It’s the same reason I have a hard time seeing myself in turtleneck tailoring (turning 30 this year). My meager facial hair can’t compensate enough.


I agree. It looks fantastic on older men, but makes those in their twenties look anachronistic, or like off-duty school prefects: the ‘costume trap’ appears to be exaggerated with younger men, perhaps because the level of formality is so far above atheleisure wear. However, if a twenty-something were to work at a place where a jacket and tie were mandatory, then Drakes would be great.

Johan Øverbye

All the more excited about my fav classic menswear brand after reading this. Great interview Simon, thanks.

Half my wardrobe is Drake’s, and it’s such joyful, life-affirming stuff. Plus the service is knowledgeable and personal as Simon points out.

Drake’s, may you prosper and keep me happy and well-dressed for many many years. Cheers!


I think the fall/winter lookbooks from Drakes have been exceptionally great for many years. But for some reason I have difficulties to like the spring/summer looks. Maybe the things that Drakes does best (other than ties) like shawl collar cardigans and tweed are more for the fall/winter-season.

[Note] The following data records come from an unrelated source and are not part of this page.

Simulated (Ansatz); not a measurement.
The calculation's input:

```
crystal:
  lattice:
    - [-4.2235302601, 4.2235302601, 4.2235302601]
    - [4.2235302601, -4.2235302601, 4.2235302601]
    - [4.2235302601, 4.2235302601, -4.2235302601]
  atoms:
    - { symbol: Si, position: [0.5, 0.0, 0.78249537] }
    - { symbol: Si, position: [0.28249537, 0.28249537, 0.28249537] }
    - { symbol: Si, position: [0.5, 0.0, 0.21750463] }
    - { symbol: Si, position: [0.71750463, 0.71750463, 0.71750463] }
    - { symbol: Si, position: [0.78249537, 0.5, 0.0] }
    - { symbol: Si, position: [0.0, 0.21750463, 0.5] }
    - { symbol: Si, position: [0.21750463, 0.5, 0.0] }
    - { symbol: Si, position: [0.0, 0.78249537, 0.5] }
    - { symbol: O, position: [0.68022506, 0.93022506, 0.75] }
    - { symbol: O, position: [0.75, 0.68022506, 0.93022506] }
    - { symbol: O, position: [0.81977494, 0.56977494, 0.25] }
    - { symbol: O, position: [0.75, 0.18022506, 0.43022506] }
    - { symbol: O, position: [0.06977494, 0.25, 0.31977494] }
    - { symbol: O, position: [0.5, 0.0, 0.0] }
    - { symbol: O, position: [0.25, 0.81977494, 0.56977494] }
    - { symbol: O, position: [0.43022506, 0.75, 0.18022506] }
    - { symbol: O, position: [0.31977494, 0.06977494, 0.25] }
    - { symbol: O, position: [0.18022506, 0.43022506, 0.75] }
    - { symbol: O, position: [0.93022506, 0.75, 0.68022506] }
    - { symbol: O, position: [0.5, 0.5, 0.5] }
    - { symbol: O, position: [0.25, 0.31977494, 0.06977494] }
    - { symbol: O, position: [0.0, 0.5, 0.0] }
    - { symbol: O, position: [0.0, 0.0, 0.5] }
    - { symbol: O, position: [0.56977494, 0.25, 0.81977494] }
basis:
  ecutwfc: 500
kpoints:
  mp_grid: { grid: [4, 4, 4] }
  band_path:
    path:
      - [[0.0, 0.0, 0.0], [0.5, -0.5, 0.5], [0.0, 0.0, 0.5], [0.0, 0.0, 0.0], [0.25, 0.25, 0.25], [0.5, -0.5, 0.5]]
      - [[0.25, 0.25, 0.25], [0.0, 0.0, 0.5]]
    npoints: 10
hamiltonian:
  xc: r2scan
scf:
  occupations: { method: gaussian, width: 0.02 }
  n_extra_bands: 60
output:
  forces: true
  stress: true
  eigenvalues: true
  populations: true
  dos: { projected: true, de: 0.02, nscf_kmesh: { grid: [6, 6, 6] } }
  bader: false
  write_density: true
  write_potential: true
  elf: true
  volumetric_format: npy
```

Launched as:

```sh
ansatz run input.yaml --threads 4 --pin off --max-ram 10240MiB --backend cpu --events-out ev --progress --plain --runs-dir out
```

Well done to Drake’s. The lookbooks are an effective means to provide a feel for combining styles, patterns and fabrics , without (as Michael said), being prescriptive. I particularly liked some of the older ones with Jason. One thought though, whilst I tend to look past the age of the models, perhaps the occasional more mature model, as there are older men out there (like myself), who may then identify more with. the products. It’s a small point though as I don’t know the target demographic. All in all Drake’s sell some great products at a reasonable price and what more can you ask for?


This is definitely a fascinating study in permanent style readership. It’s great to see, through the interview above, that the Drake’s lookbook appears so different from others because the market for the actual artifact is different. As someone who has never worked in retail, I had no idea what the value chain was for promoting various seasonal items.

I have often found myself in lust with many of the items from Drake’s seasonal collections, but the lookbooks actually go far to reduce my interest. I’ve always attributed this to the strange way the clothes are portrayed but having the insight of this interview available, it seems that maybe I am just used to clothes being presented one way and Drake’s took a decidedly unfamiliar path.

I do think the SS19 lookbook goes off a cliff in terms of presentation, however. It seems to have taken the late-oughts Ralph Lauren approach to presentation by putting pieces of fine menswear on a preppy teenager traipsing through the dirt. On the surface it doesn’t seem any less realistic than the Cesare Attolini or Loro Piana approach to using their lookbooks to try and convince you their tailored wear will turn you into a gallivanting Italian gentleman, but there is something off-putting about the Drake’s and old Ralph Lauren approach to presentation.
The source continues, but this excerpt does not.